The American Association of Airport Executives recently made changes to the requirements for the research paper. This is a good thing in that it decreasing the number of pages that are required; however, I find it difficult to decrease the number of pages of my page to meet the requirements. Currently my paper is 27 pages long and I am only half done with the discrepancy life cycle. This means that I may come in at the maximum number of pages for the old requirement, and will have to find a way to decrease the papers length. As I mentioned before the paper is on using computer-technology to assist airports in their Part 139 Self-Inspection Requirements.
I was in the seventh grade when my father brought home an IBM Apex – which could barely be called a computer by today’s standards - and I don’t ever recall a moment of my life not influenced by the computer. Having been raised with computers I feel somewhat comfortable around them, and although I continue to learn more about them everyday I know a lot about their operations and how they could help an airports operation.
By the admission of the FAA there are not many airports that have computerized record keeping systems, and this makes the number of sources for my paper limited to commercial applications that can cost thousands of dollars. I have a fundamental problem with expensive proprietary software applications, and tend to be open source minded so I have no problem providing my time pro-bono to help airports avoid the pitfalls of proprietary software.
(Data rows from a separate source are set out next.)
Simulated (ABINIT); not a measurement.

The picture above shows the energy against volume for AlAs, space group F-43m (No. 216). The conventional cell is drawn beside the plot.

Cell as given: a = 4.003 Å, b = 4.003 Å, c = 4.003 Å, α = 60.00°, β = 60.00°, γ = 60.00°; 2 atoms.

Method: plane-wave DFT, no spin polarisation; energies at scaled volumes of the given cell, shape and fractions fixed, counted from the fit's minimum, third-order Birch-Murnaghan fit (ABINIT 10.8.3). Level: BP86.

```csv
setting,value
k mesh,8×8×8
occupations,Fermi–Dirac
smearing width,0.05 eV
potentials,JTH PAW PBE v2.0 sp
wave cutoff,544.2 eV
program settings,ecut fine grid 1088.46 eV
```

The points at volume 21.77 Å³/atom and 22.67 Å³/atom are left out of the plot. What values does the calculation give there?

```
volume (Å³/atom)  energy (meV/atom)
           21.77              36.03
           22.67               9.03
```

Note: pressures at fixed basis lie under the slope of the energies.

But the paper moves along when I find myself with the time and willingness to write. Coming up with good descriptive system analysis comparing paper-based systems to computer-based system is not a simple task. Each comparison must be complete and yield a common theme, that computers are the way records should be done. Think to yourself of ways a paper-based system of checklists works, and how it could work more efficiently with computers. Then find justification for that thought, with sources other then yourself – difficult.